Don't call it a sell-out; she's been around for years, and all Meredith Miller has to show for it are two locally released CDs and a day job that pays for her to play at night. No, Miller's decision to form a band--a year ago now, in case you didn't notice--was a long time in coming. She did it for practical reasons: When the frat boys storm Deep Ellum on the weekend, the last thing they want to do is listen to a single white female strum her acoustic guitar and sing smart little folk songs about her boyfriends and her dad. She did it for financial reasons: Perhaps now she'll get signed to a major label that will finance her dreams. But most of all, she did it for artistic reasons: As far as she was concerned, when you get the chance to play with such musicians as Reed Easterwood and Bryan Wakeland, you take it without asking questions. Miller might well dream of one day waking up without having to go to work, but who in the hell would deny her such aspirations?
And besides, she says with a small laugh, "Everybody knows rock and roll's more fun than folk music."

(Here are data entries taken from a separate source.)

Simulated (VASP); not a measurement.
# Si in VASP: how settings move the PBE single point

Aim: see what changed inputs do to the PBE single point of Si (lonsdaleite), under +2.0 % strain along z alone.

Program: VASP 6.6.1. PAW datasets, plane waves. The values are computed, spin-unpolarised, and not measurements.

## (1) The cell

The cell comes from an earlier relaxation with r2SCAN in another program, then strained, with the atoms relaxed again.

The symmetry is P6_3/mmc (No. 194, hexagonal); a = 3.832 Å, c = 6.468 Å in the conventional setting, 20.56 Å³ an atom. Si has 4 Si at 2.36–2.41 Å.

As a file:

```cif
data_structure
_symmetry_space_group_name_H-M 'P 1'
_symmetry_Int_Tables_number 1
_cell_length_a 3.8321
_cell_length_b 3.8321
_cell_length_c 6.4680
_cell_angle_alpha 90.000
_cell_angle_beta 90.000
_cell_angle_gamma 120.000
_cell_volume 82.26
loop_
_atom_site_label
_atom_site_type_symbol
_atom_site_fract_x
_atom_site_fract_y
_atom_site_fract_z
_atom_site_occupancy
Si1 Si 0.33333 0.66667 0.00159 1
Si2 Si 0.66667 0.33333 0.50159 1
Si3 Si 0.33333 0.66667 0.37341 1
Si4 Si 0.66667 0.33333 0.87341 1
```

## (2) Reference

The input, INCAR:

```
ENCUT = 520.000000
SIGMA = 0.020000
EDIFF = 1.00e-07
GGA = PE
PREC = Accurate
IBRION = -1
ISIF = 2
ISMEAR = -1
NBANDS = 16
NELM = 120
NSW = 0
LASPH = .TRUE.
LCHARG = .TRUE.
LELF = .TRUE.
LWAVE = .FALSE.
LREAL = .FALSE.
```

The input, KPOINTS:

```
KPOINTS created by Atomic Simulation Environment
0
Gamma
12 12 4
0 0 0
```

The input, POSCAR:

It's been three years now since Miller moved back from Austin, where she attended the University of Texas, three years since she began playing live again, three years since she jump-started the idea of making a career out of music. Back then, she sat on the Dark Room stage and, in a deadpan-pretty voice, sang these wonderful, deceptive songs about waking up alone and falling asleep with Elvis; she wrote about admiring a boyfriend for trying to kill himself and other songs about falling in and out love easier than taking a breath. A tape of these songs, which was recorded in Austin in 1995, became a CD a year later: ifihadahifi, licensed and released by Crystal Clear Sound. Sparse in places, funny in others, beautiful at unexpected moments ("Whole," with cello and violin, is a heartbreaking highlight), the album was a significant evolution away from her indie debut Bob, which was produced and mixed without her permission.
Yet ifihadahifi sold like every other underfunded local release that doesn't get promoted outside the area code, and Miller was left wondering what to do next...which turned out to be going to work every morning.
"I've done two locally released albums now, and I haven't gone anywhere, and it hasn't gotten the labels anywhere," Miller shrugs. "There was no money for them to promote my records, and that's what has happened with every record out of Dallas. I don't have money to do it, and the label doesn't have money to do it."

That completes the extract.